John Maindonald wrote:

Chris Lloyd wrote:

Replying to John. If you plot price against say carats, you will see the truncation very clearly (at about $19,000).

Chris, the real issue is that the distribution of values of 'carat' is strongly banded, which gives the dark vertical bands in the plots to which you refer.  Most of the points are concentrated in these bands, so that one does not see the dropoff in density as the price increases.  One needs to use smoothScatter() or an equivalent to see a more visually meaningful picture.  I am attaching the plot from
with(ggplot::diamonds,(smoothScatter(carat,price)))

Or, repeat the ggplot2 plot with a small enough sample of data that the dark bands separate out to show the separate points.  Possibly also an issue is that only for higher valued diamonds is there finesse in setting the carat, setting it higher and moving the carat measures for high dollar diamonds up and away from the dark vertical bands. The second plot is from a sample of 1000 points.
samp1K <- diamonds[sample(1:nrow(diamonds),1000),]
ggplot(aes(x=carat, y=price), data=samp1K) +
    geom_point(fill=I("#F79420"), color=I("black"), shape=21) +
    scale_x_continuous(lim = c(0, quantile(diamonds$carat, 0.99)) ) +
    scale_y_continuous(lim = c(0, quantile(diamonds$price, 0.99)) ) +
    ggtitle("Diamonds: Price vs. Carat")

I do not agree that the verical bands with respect to carats are a problem. That is the DATA!!! No jeweler in history every sold a 0.99 carat diamond. I can see that you ahve not taught in a b-school! Haha.  While the price penalty at whole carats is hard to see in a plot, this does not mean is cannot be well estimated. And the effect is clear in a parametric regression with dummies for price discontinuities.

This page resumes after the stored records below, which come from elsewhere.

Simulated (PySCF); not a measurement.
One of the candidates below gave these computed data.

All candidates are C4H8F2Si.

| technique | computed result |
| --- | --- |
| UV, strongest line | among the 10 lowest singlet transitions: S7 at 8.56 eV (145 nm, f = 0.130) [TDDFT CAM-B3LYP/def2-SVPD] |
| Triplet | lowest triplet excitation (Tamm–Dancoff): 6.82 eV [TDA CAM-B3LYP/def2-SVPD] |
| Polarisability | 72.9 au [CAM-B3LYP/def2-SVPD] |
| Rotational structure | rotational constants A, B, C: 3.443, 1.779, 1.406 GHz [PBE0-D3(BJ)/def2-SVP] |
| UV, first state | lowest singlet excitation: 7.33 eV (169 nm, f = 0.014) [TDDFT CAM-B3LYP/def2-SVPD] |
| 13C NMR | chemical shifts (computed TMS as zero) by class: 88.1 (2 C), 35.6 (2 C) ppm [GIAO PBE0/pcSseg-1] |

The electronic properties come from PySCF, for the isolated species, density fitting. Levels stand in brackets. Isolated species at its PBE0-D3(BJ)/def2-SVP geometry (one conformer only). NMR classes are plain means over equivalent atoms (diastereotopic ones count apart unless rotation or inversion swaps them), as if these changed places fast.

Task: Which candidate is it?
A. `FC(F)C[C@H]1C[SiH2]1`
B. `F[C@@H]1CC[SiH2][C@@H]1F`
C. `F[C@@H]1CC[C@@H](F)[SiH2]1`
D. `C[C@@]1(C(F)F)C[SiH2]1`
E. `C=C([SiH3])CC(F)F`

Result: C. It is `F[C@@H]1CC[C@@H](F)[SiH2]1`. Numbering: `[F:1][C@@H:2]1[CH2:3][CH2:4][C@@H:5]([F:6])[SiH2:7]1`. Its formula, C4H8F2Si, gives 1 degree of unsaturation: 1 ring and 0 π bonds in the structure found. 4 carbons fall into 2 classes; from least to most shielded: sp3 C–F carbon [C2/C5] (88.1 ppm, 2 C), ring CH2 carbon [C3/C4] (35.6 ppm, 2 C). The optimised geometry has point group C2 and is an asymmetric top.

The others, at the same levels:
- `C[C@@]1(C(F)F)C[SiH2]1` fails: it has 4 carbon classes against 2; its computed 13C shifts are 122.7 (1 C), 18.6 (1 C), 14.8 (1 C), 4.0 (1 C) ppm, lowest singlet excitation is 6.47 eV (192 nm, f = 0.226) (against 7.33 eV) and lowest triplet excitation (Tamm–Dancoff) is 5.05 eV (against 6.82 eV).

There is a 2023 paper that compares the performance of a number of different machine learning approaches with this 'Diamonds' dataset, with random forests coming out on top.

Kigo, S.N., Omondi, E.O. & Omolo, B.O. Assessing predictive performance of supervised machine learning algorithms for a diamond pricing model. Sci Rep 13, 17315 (2023). https://doi.org/10.1038/s41598-023-44326-w

The article states that "The dataset contains information on approximately 53,000 diamonds sold by a US-based retailer between 2008 and 2018."

Supporting data and code are available from:
https://datadryad.org/stash/share/C6GT0Srv2PTHitjNyS29EPgAk29hHu_s2RR6CyzVpeM

Following with interest and still nervous to comment but I reckon I can see the regression line (and the truncation) on those graphs. If I could I would draw the line with a pen

Here is my estimate. Went for a polynomial rather than exponential

price = 3825.5*carat² + 2486.9*carat - 297.38 Haven't worked out confidence intervals or percentage explained variance - I just drew a line

I will read with interest for what the true relationship is. Concerned about people seeing too many of my methods

Sorry I forgot before anyone corrects me. That is log price or something like that. Or the variance is clearly log/exponential around whatever mean we have chosen. Whatever

Disclaimer - I am rusty just having fun speculating, and its strange that my function went through 5 points randomly located on a grid

Thanks Gillian, I will try out that package.

A good recourse in this context may be quantile regression, using R's qgam package.  At the very least, it will offer an insightful perspective on an analysis the fits the mean.  For example, fit 25%, 50% and 75% quantiles, allowing a check that the spread of the distribution, as measured by the inter-quartile range is reasonably constant.  Abilities in qgam have the advantange over those in quantreg that the smoothing parameters can be automatically chosen, under independence assumptions.

But is the price data really truncated?  A density plot for the prices gives little suggestion of truncation:
> d <- density(diamonds$price)
> range(d$y[d$x>0])
[1] 8.346320e-09 3.455133e-04

There is a quite detailed look at the data at
https://www.rpubs.com/Mohit_kumar_5522/diamonds_53940